A balanced chemical equation together with standard conventions adopted and including the value ∆H of the reaction is called a thermochemical equation.
The following conventions are necessarily adopted in a thermochemical equation :
1. The coefficients in a balanced thermochemical equation refers to number of moles of reactants and products involved in the reaction.
2. The enthalpy change of the reaction ∆rH has unit KJ mol-1 and will remain as it is, even if more than one mole of the reactant or product are involved but with only the magnitude changing.
3. When a chemical equation is reversed the value of ∆H is reversed sign with the magnitude remaining the same.
4. Physical states of all species is important and must be specified in a thermo chemical equation since ∆H depends on the phases of reaction and products.
5. If the thermochemical equation is multiplied throughout by a number, the enthalpy change is also be multiplied by the same number value.
6. The negative sign of ∆rH0 indicates the reaction to be an exothermic reaction and positive sign of ∆rH0
indicates an endothermic type of reaction.

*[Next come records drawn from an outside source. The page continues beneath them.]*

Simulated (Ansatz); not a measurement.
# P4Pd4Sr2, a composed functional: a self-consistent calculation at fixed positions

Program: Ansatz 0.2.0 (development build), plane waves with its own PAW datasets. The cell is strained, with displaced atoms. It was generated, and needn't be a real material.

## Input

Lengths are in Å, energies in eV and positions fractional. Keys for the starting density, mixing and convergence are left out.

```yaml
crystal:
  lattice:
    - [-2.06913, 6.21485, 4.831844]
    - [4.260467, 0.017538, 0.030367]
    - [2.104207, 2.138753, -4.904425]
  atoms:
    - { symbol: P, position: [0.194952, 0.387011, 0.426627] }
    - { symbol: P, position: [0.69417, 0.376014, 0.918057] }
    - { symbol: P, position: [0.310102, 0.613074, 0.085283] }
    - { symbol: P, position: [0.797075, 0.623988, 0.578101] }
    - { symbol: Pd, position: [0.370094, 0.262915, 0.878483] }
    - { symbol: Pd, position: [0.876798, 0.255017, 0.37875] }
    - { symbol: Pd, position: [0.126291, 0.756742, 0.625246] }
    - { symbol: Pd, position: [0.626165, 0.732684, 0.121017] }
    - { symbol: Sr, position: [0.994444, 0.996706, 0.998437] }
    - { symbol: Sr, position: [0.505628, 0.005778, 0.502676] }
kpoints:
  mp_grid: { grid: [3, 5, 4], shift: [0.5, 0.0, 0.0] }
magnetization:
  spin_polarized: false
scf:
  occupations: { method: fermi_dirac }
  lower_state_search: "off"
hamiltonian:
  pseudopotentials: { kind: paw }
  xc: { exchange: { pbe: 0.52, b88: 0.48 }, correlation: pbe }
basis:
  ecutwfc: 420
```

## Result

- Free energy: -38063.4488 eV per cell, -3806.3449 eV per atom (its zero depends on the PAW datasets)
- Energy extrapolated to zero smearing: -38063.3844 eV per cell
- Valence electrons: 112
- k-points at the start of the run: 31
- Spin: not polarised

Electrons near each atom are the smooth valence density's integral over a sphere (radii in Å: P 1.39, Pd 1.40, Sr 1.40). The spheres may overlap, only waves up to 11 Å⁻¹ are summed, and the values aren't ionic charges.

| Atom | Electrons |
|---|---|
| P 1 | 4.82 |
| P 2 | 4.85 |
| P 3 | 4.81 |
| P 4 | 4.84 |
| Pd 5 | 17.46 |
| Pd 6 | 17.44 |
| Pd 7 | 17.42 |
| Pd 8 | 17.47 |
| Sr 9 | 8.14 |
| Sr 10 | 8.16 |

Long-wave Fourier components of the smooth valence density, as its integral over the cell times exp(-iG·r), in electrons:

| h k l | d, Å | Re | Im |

For example, consider the following reaction,
2H2(g) + O2(g) --- > 2H2O(g) ∆rH 0= -483.7 KJ.mol-1
2H2(g) + O2(g) --- > 2H2O(l) ∆rH 0= -571.1 KJ.mol-1
The above thermochemical equations can be interpreted in several ways.
483.7 KJ given off per mole of the reaction ==
483.7 KJ given off per 2 moles of H2(g) consumed ==
483.7KJ given off per mole of O2(g) consumed ==
483.7 KJ given off per 2 moles of water vapour formed
The above equation describes the combustion of H2 gas to water in a general sense. The first reaction can be considered as the formation reaction of water vapour and the second reaction as the formation of liquid water. Both the reaction refer to constant temperature and pressure.
The negative sign of ∆H indicates that it is an exothermic reaction which is exothermic in the forward direction is endothermic in the revere direction and vice-versa. This rule applies to both physical and chemical processes.
eg. 2H2O(l) -- > 2H2(g) + O2(g) ∆rH0 = +571.1 KJ.mol-1
2H2O(g) -- > 2H2(g) + O2(g) ∆Hr0 = +483.7 KJ.mol-1